Smith v. Spies
This text of 2 Hall 477 (Smith v. Spies) is published on Counsel Stack Legal Research, covering The Superior Court of New York City primary law. Counsel Stack provides free access to over 12 million legal documents including statutes, case law, regulations, and constitutions.
Opinion
The action in this case, is on a special contract, whereby the defendant agreed, that if the plaintiff would purchase and deliver to him the notes of the New-Jersey Manufacturing & Banking Company, and would pay him a certain sum for discounting said notes, that he, the defendant, would take of the plaintiff all such notes as he should so purchase, and pay him the amount thereof, deducting the discount. The plaintiff, under this agreement, purchased the said notes from time to time, and they were taken by the defendant on the stipulated terms, until finally, an amount which the plaintiff had on hand, being offered to the defendant, he did not pay for the same ; and on the same day the Bank failed.

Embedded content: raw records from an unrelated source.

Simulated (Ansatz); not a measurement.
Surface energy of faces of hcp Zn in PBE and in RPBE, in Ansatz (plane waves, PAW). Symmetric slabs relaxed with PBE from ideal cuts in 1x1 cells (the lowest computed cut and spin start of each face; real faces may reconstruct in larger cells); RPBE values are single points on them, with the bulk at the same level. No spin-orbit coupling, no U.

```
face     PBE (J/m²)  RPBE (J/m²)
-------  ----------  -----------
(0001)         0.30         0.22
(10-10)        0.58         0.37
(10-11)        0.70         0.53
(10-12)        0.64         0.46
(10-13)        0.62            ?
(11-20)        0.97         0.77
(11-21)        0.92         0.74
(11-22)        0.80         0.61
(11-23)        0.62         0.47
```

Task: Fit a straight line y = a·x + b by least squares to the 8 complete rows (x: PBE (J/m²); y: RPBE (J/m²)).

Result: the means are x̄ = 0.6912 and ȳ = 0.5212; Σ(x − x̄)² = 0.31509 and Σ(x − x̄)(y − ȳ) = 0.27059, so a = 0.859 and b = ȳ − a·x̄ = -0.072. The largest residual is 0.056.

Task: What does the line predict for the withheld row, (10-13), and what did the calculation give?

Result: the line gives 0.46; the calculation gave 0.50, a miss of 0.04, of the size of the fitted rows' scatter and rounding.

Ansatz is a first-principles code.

The evidence in the case, and particularly that of the defendant’s witness, substantially supported the declaration.
1. The first objection, on the part of the defendant, to the plaintiffs recovery, is, that there is no consideration for the agreement on which the action is founded. This objection ought regularly to have been presented on a motion in arrest of judgment. The agreement is set forth in the declaration, and if the consideration there stated, is not sufficient to support the defendant’s promise, he might have demurred.
I thinly however, that the objection is not well taken. The agreement, on the part of the defendant, was'to receive the notes if the plaintiff would purchase and deliver them, and pay a certain [481]*481sum by way of discount, on them. The plaintiff acted under this agreement, and purchased the notes in question, on the faith of it, and the risk assumed, and the expenditure of money made by him in the purchase of the notes, constituted a good consideration for the defendant’s engagement.
2. It is contended, in the second place, that the defendant was not bound to guaranty the solvency of the bank, and that the bank having failed, he could not be required to take the bills. The terms of the agreement were very explicit, to take all the notes that the plaintiff should purchase ; and I should consider, that by its fair construction, the notes were to be purchased at the risk of the defendant. But be that as it may, the notes in question, were presented to the defendant, before the failure of the bank, and there is no evidence to show that at the time of the purchase of them by the plaintiff, he had any reason to suppose that such failure was about to take place. There was then a complete breach of the agreement, on the part of the defendant, before the bank stopped.
3. The plaintiff has no right to recover, under this agreement, the amount of any notes, except such as he had purchased in the course of his business, and in which he had a complete right of property. Among the bills presented by him to the defendant, was a certain sum, pledged to him by one Patten, as security for a loan. The property in these still remains in Patten, and the plaintiff cannot be permitted to recover in this action for his benefit. That sum must therefore be deducted from the verdict.
Judgment for the plaintiff for 83 dollars.
[A. Dey, Att’y for the plff. J. Wyckoff, Att’y for the deft.]